The African Women Lawyers Association (AWLA) has held a week long stakeholder workshop with its Court Users Committees (CUCs) in the Kintampo North Municipality of the Bono East Region.
The workshop forms part of AWLA’s implemented project aimed at promoting experience sharing in ensuring justice delivery for the voiceless in matters related to Sexual and Gender-based violence.
Executive Director of AWLA, Edna Kumah who took the participants through various aspects of how to handle SGBV issues urged them to report SGBV cases to appropriate quarters to ensure their effective prosecution.
"We have to take SGBV cases seriously and ensure that we report people involved in the act to the Police because they are criminal cases and need to be addressed as such," she said.
The project initiated in the year 2020 also seeks to improve on justice delivery system by empowering citizens to develop positive attitudes and relevant skills for effective participation in justice delivery processes in the country.
The project's Court User Committees (CUCs) comprises key institutions including the Commission on Human Rights and Administrative Justice (CHRAJ), the Ghana Police Service, the Domestic Violence and Victims Support Unit of the Ghana Police Service (DOVVSU), and the Legal Aid Scheme among others.
Madam Edna Kuma, further stated that the CUCs formed through the project are to assist people, especially court users (those who have their cases pending in court), to help facilitate the court processes and obtain justice, especially for women and children.
She said most citizens lack knowledge on the processes to follow to demand justice when their rights have been infringed on and sometimes feel intimidated when in court.
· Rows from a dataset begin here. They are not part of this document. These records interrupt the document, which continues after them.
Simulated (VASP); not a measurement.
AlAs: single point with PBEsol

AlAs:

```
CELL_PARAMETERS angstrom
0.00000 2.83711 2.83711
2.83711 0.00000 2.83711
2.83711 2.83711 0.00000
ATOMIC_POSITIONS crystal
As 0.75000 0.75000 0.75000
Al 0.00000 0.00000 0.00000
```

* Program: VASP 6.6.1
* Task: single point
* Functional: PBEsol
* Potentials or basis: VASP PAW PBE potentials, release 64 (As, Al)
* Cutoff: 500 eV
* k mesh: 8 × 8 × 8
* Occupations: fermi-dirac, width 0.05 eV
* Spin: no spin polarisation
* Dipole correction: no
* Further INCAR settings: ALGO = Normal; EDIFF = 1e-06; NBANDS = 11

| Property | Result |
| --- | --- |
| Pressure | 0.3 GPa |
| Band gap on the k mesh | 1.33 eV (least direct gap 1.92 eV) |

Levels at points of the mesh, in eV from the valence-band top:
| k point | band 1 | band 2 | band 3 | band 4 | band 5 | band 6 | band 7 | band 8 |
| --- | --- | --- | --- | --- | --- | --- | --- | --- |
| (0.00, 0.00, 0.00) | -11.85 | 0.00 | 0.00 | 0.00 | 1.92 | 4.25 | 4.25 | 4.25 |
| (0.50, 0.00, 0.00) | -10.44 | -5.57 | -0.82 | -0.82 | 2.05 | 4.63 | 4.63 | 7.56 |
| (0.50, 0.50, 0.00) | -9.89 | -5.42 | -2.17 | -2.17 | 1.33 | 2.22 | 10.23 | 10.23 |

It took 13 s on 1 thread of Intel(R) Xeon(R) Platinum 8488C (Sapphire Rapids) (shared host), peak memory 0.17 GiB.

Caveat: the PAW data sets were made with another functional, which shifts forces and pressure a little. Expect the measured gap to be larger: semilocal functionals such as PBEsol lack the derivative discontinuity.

Some key issues raised from participants as affecting justice delivery at the event included; long distances from court, limited number of courts, frequent adjournment of cases and additional payment to bailiffs for serving the writ of sermons, even though payment for bailiffs are part of the filling fees, among others.
The mentorship programmes for peer educators in schools; empowerment on women rights and SGBV action plan development for teachers, and the workshop for stakeholders in rights protection formed part of the implementation of AWLA’s Strengthening Communities against SGBV project in Techiman and Kintampo.
The intervention which is supported by the European Union, Oxfam Ghana, and WiLDAF, seeks to reduce SGBV against girls in schools and communities within the project districts in order “to create an enabling environment for girls and women to know, claim and exercise their rights to end sexual and gender-based violence in Ghana”.